If you worked at Canada's Clarica Life Insurance Co., the answer would be “lots.” Clarica's roster of key business officers is peppered with former IT folk. The vice presidents of group administration, human resources and marketing, as well as the director of quality business all began their careers as IT professionals. Six of Clarica's 16-person top-management team have IT backgrounds.
Clarica's success incorporating IT pros into business management is the subject of a February 2001 white paper, “Creating Advantage With Information Technology.” The authors are Blaize Horner Reich, professor of information technology at Simon Fraser University in Vancouver, British Columbia, and Michelle Lynn Kaarst-Brown of the E. Claiborne Robins School of Business at the University of Richmond in Virginia. Reich says the advantages of Clarica's approach include “faster innovation, faster deployment of new technologies, better utilization of existing technologies, and staff retention. They quickly see opportunities to solve business problems with workable IT solutions that others simply don't.”
The company's commitment to IT has paid off: Clarica was the first of Canada's life insurers to demutualize, doubling its IPO share price in 18 months. Since becoming a public company in 1999, Clarica has consistently surpassed key growth targets. For example, year 2000 earnings jumped 22% over 1999 earnings.
According to Clarica CIO Brian Gill, much of the company's business is technology-intensive, so it is critical that IT initiatives succeed. The firm's policy of transferring IT people into line management, he says, means that “even the very large initiatives that we undertake have a very, very high success rate. We never face a problem of educating senior management. We have the right sponsorship and leadership from the business area. It works.”

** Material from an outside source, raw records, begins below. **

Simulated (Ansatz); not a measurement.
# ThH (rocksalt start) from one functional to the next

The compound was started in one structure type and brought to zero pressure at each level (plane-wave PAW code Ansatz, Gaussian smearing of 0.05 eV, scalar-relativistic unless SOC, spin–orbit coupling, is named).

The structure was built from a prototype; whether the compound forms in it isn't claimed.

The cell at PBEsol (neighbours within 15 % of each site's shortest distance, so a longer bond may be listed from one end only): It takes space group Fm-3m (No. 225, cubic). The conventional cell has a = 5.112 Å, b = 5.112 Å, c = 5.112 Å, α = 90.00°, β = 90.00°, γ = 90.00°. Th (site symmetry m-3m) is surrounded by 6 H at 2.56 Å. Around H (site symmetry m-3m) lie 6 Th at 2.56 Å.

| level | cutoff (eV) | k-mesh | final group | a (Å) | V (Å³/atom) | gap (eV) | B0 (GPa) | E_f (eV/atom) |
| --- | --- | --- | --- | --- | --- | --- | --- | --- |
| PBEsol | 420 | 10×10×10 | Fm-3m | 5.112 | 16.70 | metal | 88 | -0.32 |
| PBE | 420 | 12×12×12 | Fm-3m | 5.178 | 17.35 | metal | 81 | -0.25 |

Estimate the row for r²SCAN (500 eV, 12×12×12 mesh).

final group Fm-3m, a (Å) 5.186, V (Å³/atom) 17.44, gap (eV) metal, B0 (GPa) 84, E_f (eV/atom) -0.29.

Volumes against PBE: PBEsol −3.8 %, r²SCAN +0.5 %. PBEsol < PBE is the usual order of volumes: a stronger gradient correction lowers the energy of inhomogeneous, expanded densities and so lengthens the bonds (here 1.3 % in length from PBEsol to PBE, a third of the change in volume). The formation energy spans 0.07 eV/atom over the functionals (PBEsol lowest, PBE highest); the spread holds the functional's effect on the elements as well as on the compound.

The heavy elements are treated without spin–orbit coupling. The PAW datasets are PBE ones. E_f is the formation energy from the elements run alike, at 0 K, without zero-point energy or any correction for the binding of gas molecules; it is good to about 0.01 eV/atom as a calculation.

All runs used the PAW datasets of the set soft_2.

Those results are encouraging, but not necessarily extendable to companies without a heavy reliance on IT. It's also possible that spreading IT people throughout the company may encourage a bias toward technology-based solutions.
The bigger question, though, is how to make it work. “Clarica management has always promoted from within, encouraged cross-departmental transfers and committed to developing the individual,” answers Reich.